Buyers in Japan are currently evaluating possible alternatives to taking Russian LNG, as they await more updates on the sanctions to be imposed on Russia over its invasion of Ukraine.

Japanese buyers have yet to reject or turn away supplies from the 9.6mn t/yr Sakhalin LNG in far east Russia, including spot and term cargoes, according to industry participants. But several are now considering possible alternatives in the event that they decide or have to ban Russian supplies. These options include cargo swaps with Chinese buyers, buying power from the electricity market, switching to coal for power generation or lowering power output, they said.

Japanese buyers are not avoiding Sakhalin supplies yet but "Meti is researching the number of cargoes coming to Japan from Russia in this year," a trader at a power utility based in western Japan said. Meti is Japan's trade and industry ministry.

Meti has not made any announcement regarding LNG from Russia. Japan's prime minister Fumio Kishida said on 23 February that it had decided to impose sanctions on Russia. This included banning trade with the self-proclaimed Donetsk People's Republic and Luhansk People's Republic in eastern Ukraine, as well as suspending the issuing of new sovereign debt by the Russian government in Japan. He did not mention if sanctions will be imposed on LNG.

At least eight Japanese buyers have term offtake from the Sakhalin Energy-owned Sakhalin LNG at Prigorodnoye port on Sakhalin island. Japanese firms including Jera, Hiroshima Gas, Osaka Gas, Saibu Gas, Toho Gas, Tokyo Gas, Kyushu Electric and Tohoku Electric have contracts to receive a total of around 5mn t/yr from the project.

Sakhalin is responsible for the majority of Russian LNG imports to Japan. It delivered around 6.6mn t out of the 6.91mn t Japan received from Russia in 2021, according to vessel tracking data from Vortexa. Russian supplies constituted around 8.8pc of Japan's total LNG imports of 74.3mn t in 2021. The largest LNG suppliers to Japan include Australia, Malaysia and Qatar.

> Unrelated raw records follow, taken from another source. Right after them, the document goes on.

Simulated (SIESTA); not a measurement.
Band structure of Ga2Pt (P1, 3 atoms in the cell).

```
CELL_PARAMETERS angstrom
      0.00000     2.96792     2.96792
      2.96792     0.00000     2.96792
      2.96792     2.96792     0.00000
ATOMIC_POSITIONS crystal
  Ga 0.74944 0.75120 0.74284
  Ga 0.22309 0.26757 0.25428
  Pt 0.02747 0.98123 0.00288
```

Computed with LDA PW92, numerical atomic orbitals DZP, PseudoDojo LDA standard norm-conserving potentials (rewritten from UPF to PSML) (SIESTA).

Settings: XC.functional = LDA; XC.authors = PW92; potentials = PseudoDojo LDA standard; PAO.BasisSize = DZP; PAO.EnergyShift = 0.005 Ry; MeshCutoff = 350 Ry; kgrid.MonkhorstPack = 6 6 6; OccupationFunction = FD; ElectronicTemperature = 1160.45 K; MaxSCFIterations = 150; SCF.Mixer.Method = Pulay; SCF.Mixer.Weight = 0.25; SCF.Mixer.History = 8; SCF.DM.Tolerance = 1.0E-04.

Sakhalin cargoes destined for Japan continued to load at the facility in the last few days. The 147,624m³ Energy Advance carrier, which loaded at Sakhalin on 23 February and departed a day earlier, is the latest loading. It is scheduled to arrive in Tokyo Gas' 5.3mn t/yr Hitachi terminal on 27 February, Vortexa data showed. A total of 10 Japan-bound cargoes have loaded at Sakhalin so far this month, the data showed.

The Sakhalin Energy consortium is led by Russia's state-controlled Gazprom with a 50pc stake. It includes Shell with a 27.5pc stake, as well as Japanese trading houses Mitsui and Mitsubishi with 12.5pc and 10pc respectively.

Chinese swaps

Cargo swaps with Chinese buyers are the likeliest option for Japanese buyers in the event that cargo flows from Russia are halted, given lingering unmet demand among Japanese buyers and high spot LNG prices.

"Conducting swaps with Chinese buyers is the most possible option at this point," a trader at a Japanese gas firm said.

"Yes, [Japanese buyers] are checking feasibility of swaps. It has not materialised yet," a trader at another Japanese gas company said.

"There is still some spot LNG demand from Japan for April... and the Japanese need those cargoes. So I think it's unlikely they will simply turn away term cargoes without a follow-up action," a trader at a European firm said.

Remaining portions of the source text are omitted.